The death toll in the June 28 terrorist attack against Istanbul’s Ataturk international airport rose to 43 Thursday with the death of a critically wounded three-year-old Palestinian boy. The child’s mother was among those killed in the attack, which wounded 239 others.
The worldwide horror over the triple suicide bombing in one of the world’s busiest airports has been mixed with growing anger among the people of Turkey, who blame not only the Islamic State of Iraq and Syria (ISIS), the apparent author of the terrorist act, but also this group’s principal patron and facilitator, the government of President Recep Tayyip Erdoğan.
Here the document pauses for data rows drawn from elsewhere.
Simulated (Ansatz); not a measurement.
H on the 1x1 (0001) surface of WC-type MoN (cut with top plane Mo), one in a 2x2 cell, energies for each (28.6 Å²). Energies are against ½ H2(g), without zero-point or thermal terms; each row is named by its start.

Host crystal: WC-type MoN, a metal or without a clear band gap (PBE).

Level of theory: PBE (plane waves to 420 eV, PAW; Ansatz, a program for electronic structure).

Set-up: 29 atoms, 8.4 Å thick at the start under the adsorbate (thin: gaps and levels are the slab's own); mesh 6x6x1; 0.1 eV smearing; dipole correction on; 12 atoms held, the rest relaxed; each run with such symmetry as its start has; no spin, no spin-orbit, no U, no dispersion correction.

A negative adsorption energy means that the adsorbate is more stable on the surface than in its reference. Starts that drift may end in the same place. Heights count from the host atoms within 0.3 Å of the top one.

The New York Times Thursday published an article titled “Ending Free Rein for ISIS, Turkey Learns Its Wrath,” that was strikingly blunt in its admission of the role played by the Turkish government.
“From the start of the Islamic State’s rise through the chaos of the Syrian war, Turkey has played a central, if complicated, role in the group’s story. For years, it served as a rear base, transit hub and shopping bazaar for the Islamic State ... The group’s long honeymoon with Turkey started with the country’s aid to rebel groups that were fighting the government of Bashar al-Assad of Syria, often with the blessing of Western intelligence agencies ... Because so many of the group’s foreign fighters passed through Istanbul’s Ataturk Airport, the destination itself became synonymous with intent to join ISIS.”
These so-called foreign fighters, the article acknowledges, enjoyed free movement into Turkey and on to Syria, as well as back again through Turkey and into Europe, where they have been responsible for similar terrorist atrocities.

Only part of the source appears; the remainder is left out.